It's the 1980s in the sleepy English village of Rushton. Mickey and Fred are next-door neighbours and best friends. In and out of scrapes from the day they're born, they share everything from their first cigarette to their first kiss. They're convinced that nothing will ever keep them apart. But they're wrong.

Fifteen years later, Mickey is beginning a new phase of her life with a small flower shop in London. Squeezed into the tiny flat above, she's a loving, if chaotic, single mum, juggling home and work and trying to build a secure life.

Fred, too, has moved on. Surrounded by the trappings of success - an exciting career and a London lifestyle - he's set to marry his gorgeous girlfriend in just a few short weeks. Then he bumps into Mickey for the first time since their worlds fell apart.

Tentatively picking up the threads of their lost friendship, Fred and Mickey find themselves reliving their glory days growing up in Rushton but can they ever really overcome the devastating events that once tore them apart? And is it true what they say about first loves being forever?

Warm, funny and moving, The Boy Next Door is about growing up, falling in and out of love and learning that you're never too old to be a kid.

We Say

Authors Josie Lloyd and Emlyn Rees created a masterpiece with their first co-written novel, Come Together. Using the 'he said, she said' approach, where one character tells the story for a chapter and then the other lead character narrates for the next, the two authors used a system which has been often emulated since but never matched for effectiveness. The hardest task in writing this book was always going to be creating believable characters who we actually care about, whilst using the same 'he said, she said' approach.

The Boy Next Door introduces us to Fred and Mickey (who is, by the way, female). Friends for many years during their childhood, they are split by disturbing events more involving their parents than themselves. Fifteen years later, Fred and Mickey have a chance meeting and the emotions they felt in the past are dragged kicking and screaming to the surface. Trouble is, Fred's engaged and due to tie the knot in a matter of weeks.

The Boy Next Door concentrates very much on the two lead characters, with only Fred's fiancé Rebecca getting much of a look in. Fred's friend, Eddie shows potential for being an interesting character but remains a distant backdrop for most of the story. It would be fair to say that it would have been nice to see a little more interaction with someone other than the central three characters but seeing as were left mainly in the company of Fred and Mickey, do they deserve our attention? You'd better believe it.

The first chapter of The Boy Next Door kicks off with Fred and much time is spent dealing with thoughts of his father, who we learn died in as yet unclear tragic circumstances. At first reading, the first chapter can seem a little slow and the relationship between Fred and his father somewhat muted. However, this is not accidental or ineffective writing and as the story develops, so will your understanding. The second chapter, when we first hear directly from Mickey, is a fast-paced delight which immediately drags the reader into the adventure. From this moment on, you will be in no doubt that what you are reading is pure quality and the pace never lets up.
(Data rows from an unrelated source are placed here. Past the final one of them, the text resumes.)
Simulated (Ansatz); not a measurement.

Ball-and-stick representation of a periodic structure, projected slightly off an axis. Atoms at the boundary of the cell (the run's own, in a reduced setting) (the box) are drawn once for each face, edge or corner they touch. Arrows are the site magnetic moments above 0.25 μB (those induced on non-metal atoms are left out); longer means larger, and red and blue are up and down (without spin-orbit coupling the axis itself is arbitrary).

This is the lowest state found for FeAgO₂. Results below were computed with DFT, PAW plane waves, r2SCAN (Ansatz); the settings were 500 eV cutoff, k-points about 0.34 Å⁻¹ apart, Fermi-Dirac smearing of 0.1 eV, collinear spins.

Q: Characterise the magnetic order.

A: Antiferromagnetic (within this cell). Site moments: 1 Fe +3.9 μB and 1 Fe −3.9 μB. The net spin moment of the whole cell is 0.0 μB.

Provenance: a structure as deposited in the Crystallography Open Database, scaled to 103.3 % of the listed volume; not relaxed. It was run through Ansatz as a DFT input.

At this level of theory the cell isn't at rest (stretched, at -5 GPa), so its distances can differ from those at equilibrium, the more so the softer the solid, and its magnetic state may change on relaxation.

The story slips in and out of the past, revealing Fred and Mickey's childhood and teenage years together but the amount revealed of their history is cleverly balanced so as to drag you back to the present when you'll be itching for more. As Fred and Mickey wrestle with their feelings for each other, the reader is made to feel the same emotional turmoil being felt by Fred and Mickey. The question to be answered, of course, is whether they can get it together again after all these years, despite the apparently unavoidable obstacles.

More emotionally-hitting than humourous, The Boy Next Door is a superb piece of fiction - Josie Lloyd and Emlyn Rees at their very best.